Gold, Wages, and the Great Depression

In Part I, Sumner sets the stage by examining the issues to be addressed and the strategies to be used. U.S. industrial output didn’t plunge only once during the Great Depression: it rose and fell more than a dozen times. Why was the economy so volatile? Economic historians have studied this issue for decades, but just as they have appeared to get a handle on one aspect of the puzzle, another emerges. One neglected resource for solving the puzzle—a treasure-trove of information rarely utilized in books about the Depression—is financial market data.

From 1929 to 1938, financial markets were unusually erratic and moved closely in response to news stories related to gold and/or wage legislation. The correlation is so strong that financial market data enable us to explain most of the output volatility of the 1930s. Using a simple aggregate supply and demand framework reveals that the demand shocks to the economy were triggered by gold hoarding (or changes in the price of gold), and the supply shocks were caused by policy-driven changes in hourly wage rates.

The Great Contraction, 1929–1933

Economic historians have rightly blamed banking panics and a collapse of aggregate demand for the economic decline known as the Great Contraction. Sumner, however, argues in Part II that they’ve overlooked a more fundamental factor: the surge in the demand for gold holdings. Understanding why gold hoarding soared requires that we cast our gaze afar.

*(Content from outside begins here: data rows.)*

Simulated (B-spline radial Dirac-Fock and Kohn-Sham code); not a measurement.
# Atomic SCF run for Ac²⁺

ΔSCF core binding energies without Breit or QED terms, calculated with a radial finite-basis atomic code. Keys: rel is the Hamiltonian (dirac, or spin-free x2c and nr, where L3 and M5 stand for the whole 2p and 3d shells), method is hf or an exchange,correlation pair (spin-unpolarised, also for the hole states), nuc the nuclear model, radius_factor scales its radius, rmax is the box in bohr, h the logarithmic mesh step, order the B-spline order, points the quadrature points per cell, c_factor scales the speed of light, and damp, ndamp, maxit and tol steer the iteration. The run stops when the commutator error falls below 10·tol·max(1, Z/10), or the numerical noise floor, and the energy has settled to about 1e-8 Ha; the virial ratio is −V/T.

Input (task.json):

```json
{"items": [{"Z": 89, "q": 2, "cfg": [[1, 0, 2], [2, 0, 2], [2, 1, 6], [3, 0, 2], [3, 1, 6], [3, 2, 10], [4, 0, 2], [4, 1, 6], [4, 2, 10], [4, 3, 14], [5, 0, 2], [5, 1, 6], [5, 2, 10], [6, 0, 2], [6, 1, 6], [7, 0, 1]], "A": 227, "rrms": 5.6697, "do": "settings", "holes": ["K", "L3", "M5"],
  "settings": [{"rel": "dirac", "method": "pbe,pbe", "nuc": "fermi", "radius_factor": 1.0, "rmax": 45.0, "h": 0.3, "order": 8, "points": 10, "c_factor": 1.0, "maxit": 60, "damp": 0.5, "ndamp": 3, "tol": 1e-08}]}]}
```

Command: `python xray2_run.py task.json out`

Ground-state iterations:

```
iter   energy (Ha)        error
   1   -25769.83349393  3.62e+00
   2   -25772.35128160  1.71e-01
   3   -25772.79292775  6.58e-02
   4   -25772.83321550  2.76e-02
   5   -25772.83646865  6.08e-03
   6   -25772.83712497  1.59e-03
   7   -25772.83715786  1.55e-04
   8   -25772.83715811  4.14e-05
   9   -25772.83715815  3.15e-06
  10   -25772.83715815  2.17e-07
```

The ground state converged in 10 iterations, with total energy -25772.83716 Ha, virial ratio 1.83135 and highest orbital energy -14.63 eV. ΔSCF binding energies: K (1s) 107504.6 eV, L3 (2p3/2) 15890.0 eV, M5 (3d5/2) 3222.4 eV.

Although U.S. monetary policy tightened in mid-1928, world monetary policy was stable from June 1928 to October 1929. During the twelve months that followed, however, central banks as a whole tightened sharply, and this policy switch caused (or substantially caused) a sharp drop in aggregate demand.

A key turning point in the Great Depression came in 1931. The German economic crisis and the British devaluation led to gold hoarding and a weakening of U.S. equity markets from mid-1931 to late 1932. The gold hoarding was the most important factor that depressed aggregate demand in the fall of 1931. The Federal Reserve’s increase in the discount rate in October 1931 had no impact.

Nor did the Fed’s open market purchases in the spring of 1932. Keynes suggested that this ineffectiveness might have been due to the existence of a “liquidity trap.” Friedman and Schwartz suggested that the modest upswing in late 1932 was a lagged response to the central bank’s efforts. The evidence supports neither view. The open market purchases were associated with massive gold hoarding,

a phenomenon that prevented any significant increase in the money supply. Stock prices, commodity prices, and economic output began to rise only when investors felt sufficiently confident to curtail their hoarding of gold.

Bold Experiments in Monetary Policy, 1933

In Part III, Sumner examines two of the most important policy shocks in U.S. history, both occurring in 1933. The first is Roosevelt’s dollar depreciation program. In April, at the president’s urging, the Federal Reserve took measures to raise the price level back to its 1926 level. This program, unique in U.S. history, helped cause a 57 percent surge in industrial output from March to July 1933. More precisely, the recovery resulted from the public’s expectations of future monetary expansion, not from the depreciation program alone.

The recovery was short-lived, a victim of the National Industrial Recovery Administration. In July 1933, the agency sought to sharply increase hourly wage rates—an unprecedented measure that led to a major stock market crash and helped lengthen the Great Depression by six to seven years. In a sense, there were two depressions: one related to the contraction of 1929–33 and a second, unrelated one caused by federal wage policy.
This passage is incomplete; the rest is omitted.